Here’s how the approaches line up for a typical batch or incremental pipeline:
| Concern | Dataflow / Data Fusion | Sling |
|---|---|---|
| Infrastructure to provision | Instances, workers, staging buckets | None — a single CLI |
| JDBC driver setup | Download and upload manually | Not required |
| Time to first load | Hours of configuration | Minutes |
| Incremental loads | CDC must be enabled on the server | Watermark-based, no server changes |
| Best fit | Continuous streaming at scale | Scheduled batch and incremental ELT |
If your requirement is genuine sub-second streaming replication, a CDC engine is the right tool. For the more common case of a scheduled load that runs every few minutes to a few hours, Sling skips the infrastructure and you can have a working pipeline the same day.
SQL Server to BigQuery Data Type Mapping
One of the steps that makes hand-built SQL Server to BigQuery pipelines brittle is reconciling the two type systems. BigQuery has a smaller, more opinionated set of types than SQL Server, so several source types collapse into one target type. Sling handles this mapping automatically on the first load. The common conversions:
| SQL Server type | BigQuery type | Notes |
|---|---|---|
INT, SMALLINT, BIGINT | INT64 | All integer widths map to a single 64-bit integer |
DECIMAL, NUMERIC, MONEY | NUMERIC / BIGNUMERIC | High-precision decimals promote to BIGNUMERIC |
FLOAT, REAL | FLOAT64 | |
BIT | BOOL | |
VARCHAR, NVARCHAR, TEXT | STRING | Length limits are dropped; BigQuery STRING is variable-length |
DATETIME, DATETIME2 | DATETIME | |
DATETIMEOFFSET | TIMESTAMP | Stored as UTC with the offset applied |
UNIQUEIDENTIFIER | STRING | GUIDs are written as text |
VARBINARY, IMAGE | BYTES |
If you need to override the inferred mapping for a specific column, declare it with a columns block on the stream:
streams:
"sales.orders":
object: "mydataset.orders"
columns:
order_total: "bignumeric" # force high precision
external_id: "string"
This is also where you’d pin a column that should stay text even though it looks numeric, such as a zero-padded account number.
Incremental and CDC-Style Loads
For tables that change continuously, reloading the whole thing on every run wastes time and BigQuery bytes. Sling’s incremental mode pulls only the rows that changed since the last run, which is the practical equivalent of CDC for most batch pipelines, without needing to enable change tracking on the SQL Server side:
source: sqlserver
target: bigquery
defaults:
mode: incremental
target_options:
add_new_columns: true
streams:
"sales.orders":
object: "mydataset.orders"
primary_key: ["order_id"]
update_key: "last_modified_date"
On each run Sling tracks the maximum last_modified_date it has seen and only requests newer rows, then merges them into BigQuery on the order_id key so updates land in place rather than duplicating. Because the load goes through BigQuery’s bulk path rather than streaming inserts, you avoid the per-row streaming charge, and moving fewer rows keeps the bytes-processed cost down. For the full set of modes, see the replication modes documentation. If your source is Snowflake instead of SQL Server, the same pattern covers Snowflake to BigQuery replication.
Understanding Sling Platform Components
While the CLI provides powerful command-line capabilities, Sling also offers a comprehensive web-based platform that simplifies data replication management through a visual interface.
Visual Configuration Editor
The Sling Platform includes a sophisticated configuration editor that makes it easy to create and modify replication configurations through a user-friendly interface.

The editor provides:
- Syntax highlighting for YAML configurations
- Auto-completion for connection names and options
- Real-time validation of your configuration
- Easy access to documentation and examples
Connection Management
The platform provides a centralized interface for managing all your connections, making it easy to organize and maintain your data sources and destinations.

Key features include:
- Secure credential management
- Connection testing and validation
- Stream discovery and exploration
- Role-based access control
Execution Monitoring
Monitor your replications in real-time with detailed execution statistics and logs.

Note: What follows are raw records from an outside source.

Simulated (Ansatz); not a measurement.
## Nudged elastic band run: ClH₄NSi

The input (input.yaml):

The monitoring interface provides:
- Real-time progress tracking
- Detailed performance metrics
- Error logging and troubleshooting
- Historical execution records
Platform Benefits
The Sling Platform offers several advantages over CLI-only usage:
- Team collaboration and sharing
- Centralized configuration management
- Scheduled executions
- Monitoring and alerting
- Audit logging
For more information about the Sling Platform, visit the platform documentation.
Next Steps and Resources
Now that you have a solid understanding of how to use Sling for SQL Server to BigQuery replication, here are some additional resources to help you get the most out of the platform:
Additional Examples
Database Connection Guides
Advanced Topics
Sling supports many other databases and storage systems. Check out our complete list of supported connections to explore more possibilities for your data movement needs.
Related Guides
If you’re moving data between SQL Server, BigQuery, and other warehouses, these walkthroughs cover adjacent paths:
- Postgres to BigQuery with Sling
- Snowflake to BigQuery with Sling
- MySQL to BigQuery with Sling
- SQL Server to Snowflake with Sling
- SQL Server to Postgres with Sling
Frequently Asked Questions
Does Sling support replicating SQL Server tables that contain schema-qualified names with mixed casing?
Yes. Sling preserves the source schema and table names by default, and you can override the target object using the object: key in each stream. If you need consistent casing on the BigQuery side, set target_options.column_casing: snake in your defaults so column identifiers normalize during load.
How does Sling handle the BigQuery staging area when loading from SQL Server?
Sling uploads the extracted batches to your configured GCS bucket (gc_bucket on the BigQuery connection) and then issues a BigQuery load job from those staging files. The staging objects are cleaned up automatically once the load completes, so you don’t end up with leftover files in the bucket between runs.
Can I replicate SQL Server tables with computed columns or columns of type sql_variant?
Computed columns are read as their evaluated value, which is what BigQuery expects. The sql_variant type does not have a direct equivalent in BigQuery, so Sling serializes those values as strings. If you need to keep the original semantics, write a custom sql: stream that casts the column explicitly before extraction.
What is the easiest way to add a WHERE clause when extracting from SQL Server?
Use the where: key under the stream definition for simple filters, or use a sql: stream when the predicate involves joins or expressions. For incremental loads, set update_key: to a monotonic column and Sling will manage the WHERE clause automatically across runs.
Does incremental mode work for SQL Server tables that don’t have a single primary key?
Yes, as long as you can supply a unique identifier. You can pass primary_key: as an array of multiple columns to support composite keys. If no usable primary key exists, switch to backfill mode and define a deterministic update_key.
How do I keep BigQuery schema in sync when SQL Server columns are added or dropped?
Set target_options.add_new_columns: true to have Sling automatically add new columns the first time it sees them. Column drops are not propagated by default — they would be a destructive change against historical data. You can run a manual ALTER TABLE on BigQuery if you want to remove unused columns.
Can I run the same replication file on both my laptop and the Sling Platform?
Yes. The YAML format is identical across CLI and Platform. The Platform reads the same file and just adds scheduling, agents, and monitoring on top, so you can author locally and promote to the Platform without rewrites.